3 Texas cities to celebrate Juneteenth

Montoya Hudson and her wonderful family: Phil, Princess, and Bug. Photo Credit: Kelsey Halm of Flytographer

Montoya Hudson is the creator of The Spring Break Family. With her husband, Phil, and their adorable daughters, they equip working families with the knowledge they need to explore the world as a family. Although her favorite hobby is travel, she calls Houston, TX, home.

As a young Black girl growing up in south Texas, Juneteenth has always been a part of my upbringing. My mother, who grew up in the aftermath of a Jim Crow south, made sure of it. The Emancipation Proclamation, the legal decree that abolished slavery in the United States, was issued in 1862, but it took two and a half years for the good news to reach the city of Galveston in Texas. As such, we recognize the end of slavery in the United States on June 19th,1865, or Juneteenth.
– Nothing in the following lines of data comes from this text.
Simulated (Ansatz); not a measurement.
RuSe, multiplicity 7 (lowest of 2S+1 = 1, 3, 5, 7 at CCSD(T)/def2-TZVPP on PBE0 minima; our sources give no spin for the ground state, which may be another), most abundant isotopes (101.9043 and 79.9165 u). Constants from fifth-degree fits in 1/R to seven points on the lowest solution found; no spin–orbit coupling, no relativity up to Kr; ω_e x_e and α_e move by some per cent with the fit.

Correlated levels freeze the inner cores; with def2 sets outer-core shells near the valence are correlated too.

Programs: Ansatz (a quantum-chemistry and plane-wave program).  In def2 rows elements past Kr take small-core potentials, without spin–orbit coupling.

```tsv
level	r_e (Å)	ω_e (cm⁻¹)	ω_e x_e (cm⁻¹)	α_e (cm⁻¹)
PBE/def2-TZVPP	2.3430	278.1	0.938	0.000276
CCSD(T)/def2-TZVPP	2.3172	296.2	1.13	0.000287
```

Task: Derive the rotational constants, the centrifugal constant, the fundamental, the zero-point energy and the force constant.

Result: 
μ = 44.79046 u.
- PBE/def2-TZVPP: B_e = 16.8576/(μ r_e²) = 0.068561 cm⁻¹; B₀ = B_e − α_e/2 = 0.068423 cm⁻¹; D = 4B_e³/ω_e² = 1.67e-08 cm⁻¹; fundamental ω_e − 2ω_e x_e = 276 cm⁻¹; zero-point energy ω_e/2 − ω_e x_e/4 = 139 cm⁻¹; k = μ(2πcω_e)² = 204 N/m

As a kid, I attended lively gatherings at Hermann Park in Houston, TX, to celebrate the holiday. People from all over would gather to honor our good fortune. Children would roll down the nearby hill while enjoying the summer sun. The adults held endless domino battles at makeshift tables and recounted how things were “back in the day.” They’d play zydeco music, sing the blues, and serve classic Southern dishes like barbeque and crawfish with potatoes and corn. It was a cacophonous blend of old and new, of past and present that my family looked forward to every year. Although commemoration of the holiday has evolved since then, the root of Juneteenth remains the same: jubilee, community, and history.

Here are three Texas cities where you can celebrate Juneteenth with your family.

Juneteenth Means Jubilee

Galveston, TX, can easily be considered the epicenter of Juneteenth. It’s where the Union army announced the end of slavery across the state of Texas and where some of the first recorded Juneteenth celebrations took place. For years after the proclamation, freed African Americans would make an annual pilgrimage back to Galveston to celebrate the occasion.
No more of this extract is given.